A Maverick Sidesteps Stodgy Banks
TOKYO
Takashi Yoneda has a vision of how he wants his life to turn out that can only be described as Far East Hampton: No working dinners on Fridays, a country house for the weekends, and no breakfast meetings on Monday mornings. Of course, he plans on doing well financially. He says he already is.
Saying things plainly is part of Mr. Yoneda's shake-things-up style. Fortyish, built like a slightly undersized linebacker, he speaks easy-going, idiomatic English, has an American business partner, and is married to an Air France flight attendant.
This aggressively global entrepreneur represents two aspects of the evolving Japanese economy. One is that the work force has ceased to be a group of faceless men interested in lifelong jobs at a big corporation and willing to work beyond reason for the privilege.
What Yoneda wants, aside from satisfying work, is a lifestyle, something that is a foreign concept to most Japanese breadwinners.
The other evolution is in Yoneda's mtier: finance. One can argue about the pace of change in Japan's economy or the sincerity of the government's reforms. But this much is certain: The banking system that funded Japan Inc. for most of the past half century is doomed. If the system were to crash heavily, the impact would badly hurt Wall Street. The best hope is that it will crash lightly, the effects of its breakdown cushioned by politicians willing to make tough decisions.
Yoneda, in his own small way, is trying to create a soft landing. He sees a new system in which companies are not reliant on banks for capital and where people can do more than keep their savings in banks or add them to the pool administered by Japan's postal service.
From his style of speech to his career path, Yoneda is a maverick in Japan, but even the government is now pleading for more people to show initiative and innovation. The Economic Planning Agency, in July's annual report, said "the government should strive for structural reform which will reward risk-taking economic activities fairly." Many Japanese are fond of noting that entrepreneurs created Sony, Honda, and other icons of Japan's economic success.
Yoneda spent the beginning of his career at the large, prestigious Industrial Bank of Japan (IBJ). "I come from one of the most eminent financial institutions, where they take the cream of the crop from the universities, and I was told I was crazy to leave," he says. But in 1991 he quit anyway and says his old colleagues praise his foresight. "Oh, Takashi," he quotes his friends as saying, "you've made the right move."

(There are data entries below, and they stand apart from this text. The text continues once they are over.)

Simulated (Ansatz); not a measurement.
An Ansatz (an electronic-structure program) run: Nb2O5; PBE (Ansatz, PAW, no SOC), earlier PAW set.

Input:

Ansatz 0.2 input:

A good system that hung on too long
The existing banking system was brilliant while it lasted, but it has now become a huge drain on the world's second-largest economy. After World War II, the bureaucrats in Japan's Ministry of Finance decided to keep control of the allocation of credit so they could guide the rebuilding of the country's industries. They made it very difficult for companies to raise funds in the stock market - where many players make control impossible - and made bank loans the only real source of capital.
For a while, this arrangement produced winners all around. The banks burgeoned, since depositors had few other options. The banks also profited, since they didn't have to pay a lot of interest. And in exchange, they obeyed when the ministry suggested offering cheap loans to certain companies, in accordance with the government's plan for industrial growth.
But government policy also helped produce the bubble economy of the late 1980s, whose collapse left banks saddled with real estate and other assets that had plunged in value. Japanese financial institutions may hold as much as $1 trillion in unrecoverable loans, a situation the government is trying to extricate the country from without generating panic or large numbers of bankruptcies.
Yoneda joined IBJ in 1981 after graduating from Waseda University, a name-brand private college in Tokyo. The bank sent him to Tufts University's Fletcher School of Law and Diplomacy in Medford, Mass., for a graduate degree.
According to his friend Motoyasu Yukawa, a manager at IBJ, Yoneda was considered a rising star, but some of his efforts were frustrated. In the late 1980s he worked hard on a plan to have IBJ introduce a retail charge card, a bold step for a staid institution. But a rival bank objected, threatening to cancel a business partnership. In the cozy world of Japanese banking, going it alone has not been an option.
Mr. Yukawa says that Yoneda frequently talked about getting out. "He wanted to be a real coordinator, to be really doing international business. Many people asked, 'Why, what is your complaint?' " Yukawa recalls. "No one understood him." Yoneda was the first to depart the bank from the batch of recruits who joined in 1981; only Yoneda has started his own firm.
That company, Global Link Associates, has its small offices in a district populated by foreign bankers and businessmen - at lunchtime you might think you were in New York or Frankfurt. Yoneda and other investors have raised a small venture-capital fund, worth $6 million. He's also functioned as a private banker for wealthy individuals and is now trying to encourage investors and fund managers to put their money directly into companies rather than going through a stock market.
All three activities are standard in Europe and the United States, but rank as innovations in the time-warp world of Japanese finance.
In the meantime, Yoneda says he's paid off the loans he took to start the firm and is paying himself 20 million yen a year. That salary translates to $140,000, perhaps not top dollar in the world of finance, but Yukawa says it's more than Yoneda's peers at IBJ are making. They've just taken a pay cut, a reflection of the bank's sagging stock price, portfolio full of bad loans, and dim prospects - a set of circumstances that affects most Japanese banks.
Will any Japanese banks survive?
Today, with increased foreign competition due to deregulation, some analysts wonder just how many of Japan's big banks will last.
"In this new global financial game, can any Japanese financial institution survive?" asks Kenichi Ohmae, a widely published author and management expert. "The answer, as far as I know, and I've been one of the best consultants in this field, is zero. Because [the banks] are almost like overprotected children."
Yoneda has good things to say about the efficiency and creativity shown by Japan's big manufacturing companies, some of which are prospering despite years of stagnation and huge currency fluctuations. But as for the service and financial industries, he adds: "Can you say they're efficient? No way. Can you say they're creative? No way.
"Japan has to go through major reforms in these areas, and I hope I'll be a catalyst."